Fed will have the say on key parts of OCC’s fintech charter

Register now

WASHINGTON — The Federal Reserve is under increasing pressure to provide clarity on whether nonbank fintech firms that receive a special federal charter will have direct access to central bank lending and to the U.S. payment systems.

The Office of the Comptroller of the Currency confirmed in July that it would accept applications from fintech firms for a "special-purpose" national bank charter, although the new license has been legally challenged by state regulators.

But many experts say the OCC's charter would lose value if the Fed did not allow direct entry to fintech firms. Those firms now, for example, can access the payments system only through bank partners.

During early discussions about the OCC charter, a decision by the central bank about allowing fintech firms into the payments system or to become a Fed member "may have been on the back-burner but was certainly on the stove," said former Comptroller of the Currency Thomas Curry, who had initiated the charter plan while at the agency.

But Curry, now a partner at Nutter McClennen & Fish LLP, said the July 31 announcement by current Comptroller Joseph Otting, that firms can now submit applications, requires the Fed to be more involved.

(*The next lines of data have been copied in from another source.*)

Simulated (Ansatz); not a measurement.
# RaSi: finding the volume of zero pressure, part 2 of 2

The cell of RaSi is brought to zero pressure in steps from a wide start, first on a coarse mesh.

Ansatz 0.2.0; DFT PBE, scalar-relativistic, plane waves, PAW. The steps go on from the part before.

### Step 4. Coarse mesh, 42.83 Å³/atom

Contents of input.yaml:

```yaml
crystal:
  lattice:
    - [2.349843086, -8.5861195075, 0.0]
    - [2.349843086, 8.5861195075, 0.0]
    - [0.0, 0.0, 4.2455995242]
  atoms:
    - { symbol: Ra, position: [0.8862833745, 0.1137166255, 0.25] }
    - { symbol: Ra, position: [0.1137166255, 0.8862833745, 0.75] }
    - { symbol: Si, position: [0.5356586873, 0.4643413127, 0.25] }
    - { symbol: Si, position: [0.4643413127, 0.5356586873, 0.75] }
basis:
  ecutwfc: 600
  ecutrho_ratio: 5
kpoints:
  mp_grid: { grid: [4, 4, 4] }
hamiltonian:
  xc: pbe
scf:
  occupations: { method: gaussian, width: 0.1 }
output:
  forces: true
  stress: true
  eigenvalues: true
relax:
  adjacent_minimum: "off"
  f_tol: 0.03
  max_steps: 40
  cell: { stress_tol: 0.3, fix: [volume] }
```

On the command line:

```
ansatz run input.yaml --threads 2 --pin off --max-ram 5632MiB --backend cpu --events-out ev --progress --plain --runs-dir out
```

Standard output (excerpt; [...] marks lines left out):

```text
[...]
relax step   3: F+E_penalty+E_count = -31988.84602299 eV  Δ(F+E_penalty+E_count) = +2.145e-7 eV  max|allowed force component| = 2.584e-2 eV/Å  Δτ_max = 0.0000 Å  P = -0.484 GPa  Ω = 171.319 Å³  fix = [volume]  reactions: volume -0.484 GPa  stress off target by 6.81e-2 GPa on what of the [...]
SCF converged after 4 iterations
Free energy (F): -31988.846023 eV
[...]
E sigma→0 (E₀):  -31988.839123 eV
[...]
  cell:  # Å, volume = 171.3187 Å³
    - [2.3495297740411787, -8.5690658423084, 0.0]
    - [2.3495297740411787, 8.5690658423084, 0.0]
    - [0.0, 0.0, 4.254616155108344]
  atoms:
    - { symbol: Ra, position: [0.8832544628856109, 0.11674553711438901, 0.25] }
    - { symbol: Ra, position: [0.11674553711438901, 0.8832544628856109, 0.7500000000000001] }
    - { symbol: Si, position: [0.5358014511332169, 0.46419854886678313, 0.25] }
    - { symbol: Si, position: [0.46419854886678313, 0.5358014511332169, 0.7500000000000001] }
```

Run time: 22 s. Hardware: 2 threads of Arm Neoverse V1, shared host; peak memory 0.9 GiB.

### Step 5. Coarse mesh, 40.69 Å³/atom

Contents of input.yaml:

“The fact that Comptroller Joseph Otting announced they would proceed does" give the Fed "more incentive ... as the gatekeeper of the payments system to reach out to the OCC as it considers an applicant,” Curry said.

At a recent fintech conference in Washington, a Fed official said agency staff has been meeting more frequently with fintech firms in the past year and those discussions have included other regulators at the table. He signaled that the Fed will make a decision on access to the payments systems and the central bank's lending facilities for each fintech applicant of the OCC charter.

“The Federal Reserve staff has been coordinating closely with the OCC on this charter issue. And we’re trying to follow all the related developments,” said Jeff Ernst, senior fintech risk manager at the Fed, during the Sept. 6 conference. “For any recipient of a charter, there are going to be really difficult policy and interpretive issues the Federal Reserve is going to have to face, such as whether a charter recipient will become a member of the Federal Reserve System and whether they would gain access to Federal Reserve services.”

To be clear, no firm has yet received the charter, and both the Conference of State Bank Supervisors and the New York State Department of Financial Services have revived legal challenges to block the charter.

But the fintech charter was separately endorsed in a Treasury Department report in July, which called for regulatory coordination between the OCC and the Fed.

"National banks, including special purpose national banks, are required (with limited exceptions) to become members of the Federal Reserve System," the Treasury report said. "The Federal Reserve would have to assess whether an OCC special purpose national bank would be given access to the Federal Reserve payment systems."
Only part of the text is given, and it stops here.